But think about a piece of land that is very steep, and where erosion is taking place. There aren’t enough tree roots to hold the earth together, let’s say; the rain falls, in torrents, and carries the earth down streams which form gullies; again, the earth is still not bound together because there aren’t enough plants there; the wind blows; the erosion goes further; next time the water comes, it runs in the very same gullies, and deepens them; and widens them. The configuration of this system is such that the forces which it gives birth to, which arise in it, in the long run act to destroy the system. The system is self-destroying; it does not have the capacity to contain the forces which arise within it.
The system of the trees and wind is whole; the system of the gully and the rain is unwhole.
But the word “whole” is too enclosed.
It suggests closure, containment, finiteness. When you call a thing whole, it makes you think that it is whole unto itself, and isolated from the world around it. But a lung is whole, only so long as it is breathing oxygen from the air outside the organism; a person is whole only so long as he is a member of some human group; a town is whole only so long as it is in balance with the surrounding countryside.
The word carries a subtle hint of self-containment. And self-containment always undermines the quality which has no name. For this reason, the word “whole” can never perfectly describe this quality.
Another facet of the quality which has no name is caught by the word “comfortable”.
The word “comfortable” is more profound than people usually realize. The mystery of genuine comfort goes far beyond the simple idea that the word first seems to mean. Places which are comfortable are comfortable because they have no inner contradictions, because there is no lit- tle restlessness disturbing them.
Imagine yourself on a winter afternoon with a pot of tea, a book, a reading light, and two or three huge pillows to lean back against. Now make yourself comfortable. Not in some way which you can show to other people, and say how much you like it. I mean so that you really like it, for yourself.
You put the tea where you can reach it: but in a place where you can’t possibly knock it over. You pull the light down, to shine on the book, but not too brightly, and so that you can’t see the naked bulb. You put the cushions behind you, and place them, carefully, one by one, just where you want them, to support your back, your neck, your arm: so that you are supported just comfortably, just as you want to sip your tea, and read, and dream.
When you take the trouble to do all that, and you do it carefully, with much attention, then it may begin to have the quality which has no name.
Yet the word “comfortable” is easy to misuse, and has too many other meanings.
There are kinds of comfort which stultify and deaden too. It is too easy to use the word for situations which have no life in them because they are too sheltered.
A family with too much money, a bed which is too soft, a room which always has an even temperature, a covered path on which you never have to walk out in the rain, these are all “comfortable” in a more stupid sense, and so distort the central meaning of the word.
A word which overcomes the lack of openness in the words “whole” and “comfortable” is the word “free”.
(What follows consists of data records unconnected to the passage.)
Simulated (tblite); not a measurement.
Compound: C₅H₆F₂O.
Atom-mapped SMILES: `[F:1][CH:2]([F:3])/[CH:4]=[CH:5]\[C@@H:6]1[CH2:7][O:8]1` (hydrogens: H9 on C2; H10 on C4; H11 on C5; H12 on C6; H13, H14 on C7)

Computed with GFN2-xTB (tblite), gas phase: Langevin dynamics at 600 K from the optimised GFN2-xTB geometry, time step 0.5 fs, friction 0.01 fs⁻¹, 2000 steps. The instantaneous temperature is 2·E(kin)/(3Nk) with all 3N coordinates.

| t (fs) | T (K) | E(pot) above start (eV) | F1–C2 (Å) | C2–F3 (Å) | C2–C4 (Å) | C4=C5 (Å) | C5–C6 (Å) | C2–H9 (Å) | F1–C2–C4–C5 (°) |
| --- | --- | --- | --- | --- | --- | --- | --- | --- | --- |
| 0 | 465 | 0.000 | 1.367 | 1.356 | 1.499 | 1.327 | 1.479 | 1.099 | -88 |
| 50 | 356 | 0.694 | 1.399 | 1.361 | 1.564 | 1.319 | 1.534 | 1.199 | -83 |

The quality without a name is never calculated, never perfect; that subtle balance of forces only happens when the ideas and images are left behind; and created with abandon.
Think of a truck, filled with bags of cement. If the bags are stacked perfectly, in lines, it may be careful, and intelligent, and quite precise. But it will not begin to have the quality without a name, until there is a certain freedom there: the men who piled the bags, running, and throwing them, forgetting themselves, throwing them- selves into it, lost, wild…
And a steel mill too can have this quality because its freedom and its wildness show there, blazing in the night.
And yet, of course) this freedom can be too theatrical: a pose, a form, a manner.
A building which has a “free” form — a shape without roots in the forces or materials it is made of — is like a man whose gestures have no roots in his own nature. Its shape is borrowed, artificial, forced, contrived, made to copy outside images, not generated by the forces inside.
That kind of so-called freedom is opposite to the quality which has no name.
A word which helps restore the balance is the word “exact.”
The word “exact” helps to counterbalance the impression of other words like “comfortable” and “free.” These words suggest that the quality without a name is some- how inexact. And it is true that it is loose and fluid and relaxed. But it is never inexact. The forces in a situation are real forces. There is no getting round them. If the adaptation to the forces is not perfectly exact, there can be no comfort, and no freedom, because the small forces which have been left out will always work to make the system fail.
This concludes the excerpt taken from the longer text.